On February 25, Fastly shared the first part of their speaker series on security with Alex Pinto, Chief Data Scientist of Niddel and leader of the MLSec Project. The topic of his presentation was data science machine learning and security. The biggest issue that Pinto wanted to address is the marketing fluff that surrounds A.I./machine learning and security.
A lot of companies use “machine learning” as a buzzword to seem current with their trends, but Pinto stresses that this just hurts buyers and investors who know don’t know if they are buying the correct products or funding the right developments. He stressed awareness over certain heavy-handed marketing terms such as:
- Big data security analytics
- Hyper-dimensional security analytics
- 3rd generation artificial intelligence
- Secure because of math
All of these tend to be used as marketing terms without much backup on the details. Big data security analytics is usually sold as a big mythical creature that promises you nothing will go wrong and all the problems that others can’t solve, they can. The big issue with this and the reason it needs to be address is because without the right security features, your network could suffer lasting damages and extensive costs.
Difficulty of Evaluation
One of the main problems that comes with security is questioning whether your system is fully protected or not, and a lot of this has to do with the fact that many security people don’t share information. Public data sets are incredibly scarce in this industry, which makes having a benchmark of your protection a lot more difficult.
Pinto then began discussing the issues that arise when using anomaly detection with machine learning. To begin, anomaly detection works best for well-defined processes on simpler systems. Using anomaly detection compares known means to the system, which makes it good at looking at single, consistently measurable variables. It is often the basis for most fraud prevention or used by devops to measure against different stats on their dashboards.
The problem with anomaly detection though, is that the data tends to be too diverse. Anomaly detection is like trying to measure a distance, so if a piece of data is way outside of the normal range, you know based on the distance that it is problematic. But the more dimensions you add, the more ways you have to look at the data, which means that these distances begin to look the same.

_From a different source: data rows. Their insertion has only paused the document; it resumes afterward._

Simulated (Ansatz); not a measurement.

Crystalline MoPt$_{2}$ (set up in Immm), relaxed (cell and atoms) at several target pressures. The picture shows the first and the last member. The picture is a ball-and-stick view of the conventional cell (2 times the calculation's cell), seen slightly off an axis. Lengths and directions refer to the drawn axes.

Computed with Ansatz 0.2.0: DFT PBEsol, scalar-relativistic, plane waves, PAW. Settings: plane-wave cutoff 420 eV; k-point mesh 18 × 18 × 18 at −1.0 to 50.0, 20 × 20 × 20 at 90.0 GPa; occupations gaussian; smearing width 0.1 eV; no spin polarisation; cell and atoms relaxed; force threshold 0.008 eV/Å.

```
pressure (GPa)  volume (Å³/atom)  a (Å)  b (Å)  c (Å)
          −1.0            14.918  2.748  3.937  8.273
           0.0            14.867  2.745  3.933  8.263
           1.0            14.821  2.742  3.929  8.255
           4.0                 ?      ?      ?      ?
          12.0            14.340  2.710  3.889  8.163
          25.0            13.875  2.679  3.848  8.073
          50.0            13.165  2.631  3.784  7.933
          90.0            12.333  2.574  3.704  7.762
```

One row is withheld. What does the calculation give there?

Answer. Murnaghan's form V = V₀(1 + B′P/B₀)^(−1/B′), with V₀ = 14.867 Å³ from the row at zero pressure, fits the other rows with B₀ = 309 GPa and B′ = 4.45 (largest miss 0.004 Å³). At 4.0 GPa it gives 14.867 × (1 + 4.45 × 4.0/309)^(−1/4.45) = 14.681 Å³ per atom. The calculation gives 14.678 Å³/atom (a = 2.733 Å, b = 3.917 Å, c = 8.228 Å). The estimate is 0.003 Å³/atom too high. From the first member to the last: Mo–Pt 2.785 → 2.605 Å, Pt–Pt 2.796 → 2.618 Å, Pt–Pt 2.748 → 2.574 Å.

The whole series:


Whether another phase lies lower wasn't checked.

For instance, Pinto brought up this analogy–say there is square with a circle overlapping it and you want to find the distance from the center of the square to the edge of the circle. It’s pretty easy and straightforward. Now say that you have a cube with a sphere over lapping it–suddenly the distance becomes meaningless with increased volume and dimensions.
People using anomaly detection have a bunch of small models with small dimensionalities, but when you add more, detection becomes tricky and the system becomes vulnerable. For instance, consider normality-poisoning attacks. Your system is designed to compare your data to a “normal” preset, but what is the perfect normal? It doesn’t matter how you train the model, if it’s told the wrong information in the beginning, it will never learn the right way.
The Anomaly Detection Pyramid
Pinto goes on to breakdown his basic pyramid of importance when it comes to different factors that decide how to integrate machine learning anomaly detection.
Pinto stresses that the main issue most systems have is insufficient ground truth. You could have the most extensive set of features and the best algorithm, but if the system doesn’t have specifics to compare the data to then none of it matters. When it comes to unsupervised machine learning algorithms, they don’t have the ground truth to compare their information to, which Pinto calls “lazy.”
Without any ground truth, you don’t have control over the base knowledge, which means your security can easily be compromised by attackers. Unsupervised anomaly detection may be great for exploratory matters and learning what you should build, but otherwise it should never be put into production.
Supervised Machine Learning
What Pinto recommends for security is implementing a supervised machine learning system, which improves security by trying to establish a wider ground truth. He claims that there is a good amount of data out there for malicious content to compare to your system, but that vetted non-malicious data is still a challenge. TImeliness is also a big challenge since you have to continuously train the model, but this has become easier with open source software.
When it comes to malware data, they’ve had a lot more success in clustering malware samples, which means that if you know something is bad, it is easy to detect, but classifying them without the knowledge beforehand has been less successful.
Many state of the art AV companies, though, have an absurd amount of samples. They’re been researching and consolidating data on them for decades, making machine learning anomaly detection much better. Pinto urges that you should still be careful though, because some papers that have surfaced suffer from bad ground truth.
There have also been advancements in using network-based data, such as DGA classification and domain classification in general malware network behavior, using that to train a supervised machine learner, but it has proven more difficult for developers who are currently working on it.
There’s also a focus on using threat intelligence data, mimicking the way an analyst would use this info to come to the same conclusion they would in the domain. Basically, by describing the relationship between known bad data on the internet, you can uncover the hidden links between specific actor infrastructure just like and analyst would.
Also one last buzzword Pinto notes to be weary of is the phrase “Deep Learning.” What it is in layman’s terms is premature optimization. Again, though, if you don’t have good ground truth, optimizing your system will do nothing for you.
You should remember when it comes to optimization that most security-based data is messy, very categorical, contains lots of missing values and that the actual model accuracy is a tiny component in a soulutions success. Overall, when considering machine learning Pinto suggests making sure you have an answer to the following four questions in order to confirm that you are using it for the betterment of you system
- What are you trying to achieve with adding ML to the solution?
- What are the sources of ground truth for you models?
- How can you protect the features and ground truth from adversaries?
- How does the solution and processes around it handle false positives/false negatives?